PSOE leader Pedro Sanchez has unveiled his blueprint for government.

The Socialist general secretary’s 53-page document was sent to all Spain’s political parties on Monday.

REFORM: Sanchez's document points the way
REFORM: Sanchez’s document points the way

Spain has been without a government since the general election on December 20 when no party was able to secure an overall majority.

Sanchez was called upon by King Felipe to form a government at the second investiture session after PP leader Mariano Rajoy turned down the chance to do so.

In the document, Sanchez declares his inention to reform the constitution and ‘develop Spain into a federal state’.

“The nature and  range of the reforms we need will require everybody’s participation and attention,” said the document.

“Only then will will it be possible that the new phase starts and its benefits can be extended for decades to all today’s citizens and those who follow us.”

There is one mention of Catalunya in the document, which makes no reference to Podemos’s demand for a referendum on Catalan independence.





  1. Constitutional reform must include removing land use control from municipalities, and to require all of Spain to follow democratic EU housing directives on land rights and sustainability. Changing THAT would, indeed, be a significant step forward, one that would remove much of the corruption from construction and urbanization.
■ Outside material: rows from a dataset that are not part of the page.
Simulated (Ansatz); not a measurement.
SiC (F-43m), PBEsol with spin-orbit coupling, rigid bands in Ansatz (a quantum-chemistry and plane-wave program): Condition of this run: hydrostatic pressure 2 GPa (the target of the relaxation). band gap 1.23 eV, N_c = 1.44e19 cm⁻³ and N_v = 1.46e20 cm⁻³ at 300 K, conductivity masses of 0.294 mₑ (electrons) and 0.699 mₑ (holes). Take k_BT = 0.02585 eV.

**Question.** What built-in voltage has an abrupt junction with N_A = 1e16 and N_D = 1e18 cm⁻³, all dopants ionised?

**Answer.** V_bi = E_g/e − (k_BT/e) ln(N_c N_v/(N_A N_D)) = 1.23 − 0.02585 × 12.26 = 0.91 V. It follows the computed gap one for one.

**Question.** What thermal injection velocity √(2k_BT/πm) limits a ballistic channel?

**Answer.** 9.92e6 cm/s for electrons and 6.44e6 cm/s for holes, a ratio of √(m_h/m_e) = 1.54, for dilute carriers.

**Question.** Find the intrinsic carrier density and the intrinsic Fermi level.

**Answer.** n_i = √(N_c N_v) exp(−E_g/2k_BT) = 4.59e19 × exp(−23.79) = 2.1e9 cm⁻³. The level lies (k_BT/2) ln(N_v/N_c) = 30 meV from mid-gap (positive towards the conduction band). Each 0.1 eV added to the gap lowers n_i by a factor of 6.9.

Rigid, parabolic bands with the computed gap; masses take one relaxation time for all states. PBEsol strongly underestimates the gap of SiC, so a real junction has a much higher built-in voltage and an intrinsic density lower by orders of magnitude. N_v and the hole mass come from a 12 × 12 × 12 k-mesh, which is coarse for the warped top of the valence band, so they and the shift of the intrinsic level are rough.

  2. Developing Spain into a ‘federal state’ will lead to a faster growth of Spanish public debt, as every ‘state’ will donate extra gifts to its population without regard to the total debt of Spain. You may watch that in the Federal Republic of Germany where the federal budget generates a plus, while all seventeen states (with the exception of Bavaria) are increasing their debt every year. Also, as can already be seen with Catalunya, the wealthy states will refuse to contribute to the federal budget and duties and to support the poor states. Spain should not waste time into those constitutional changes but should concentrate on its real problems: minor efficiency of economy and administration, high unemployment, increasing public debt, ongoing corruption

  3. Agreed Wolfgang, but Sanchez and his PSOE party couldn’t get anything right if their lives depended on it. You only have to look at the state of Andalucia to see how useless they are, they have failed the region for over 30 years. He bangs on about corruption while conveniently forgetting the ERE scandal. His party are also responsible for the so called illegal property situation and subsequent demolitions in Andalucia. A singularly unpleasant individual who could do a lot of damage.

  4. Chas,
    a good post, maybe your opinion comes from experience in the USA as there are always scandals involving ‘rezoning’.

    Sadly PSOE frontman says nothing on this vital point, so it will be brown envelopes as usual.

    Wolfgang, another good post. As long as we have whores for politicians, nothing will change. listen to the scum when they say the ‘solution must be a political one’ – politics is the problem and never the solution, same as religion, two sides of the same faece.

    • In the USA things are not comparable: with the exception of big urban areas or ecologically sensitive lands, zoning laws are published and generally quite clear and the permit process short.
      My statements come from experience with Spanish municipal councils who perform as local notables and associations demand, and a close reading of the Spanish Constitution.
      In most USA towns, getting a building permit entails going to town hall, paying between $50 and $200 (depends on size of community), and building something which is not too far out of local character. In many rural places there are few if any regulations other than paying that small fee and meeting plumbing, electrical and water run-off standards.
      British and USA common law has had a strong positive influence on urban planning and construction, as opposed to Continental Roman law, which assumes rights are granted through the powerful generosity of civil or ecclesiastical authorities (the state) rather than natural, inalienable rights of the population. That authoritarian urge runs strong in Spain. Of course the expansion of rights to all is a long process everywhere, the UK and USA included.
      By contrast, in Europe one begins with formal law: people can only do only what the myriad regulations and those in authority permit, and regulations always conflict, which means one must negotiate with local politicians over who gets what percent of your money. ‘Negotiation’ is the net which gathers the bribes and gifts. This state of affairs is the result of authoritarian levantine and Catholic history and culture quashing enlightenment influences.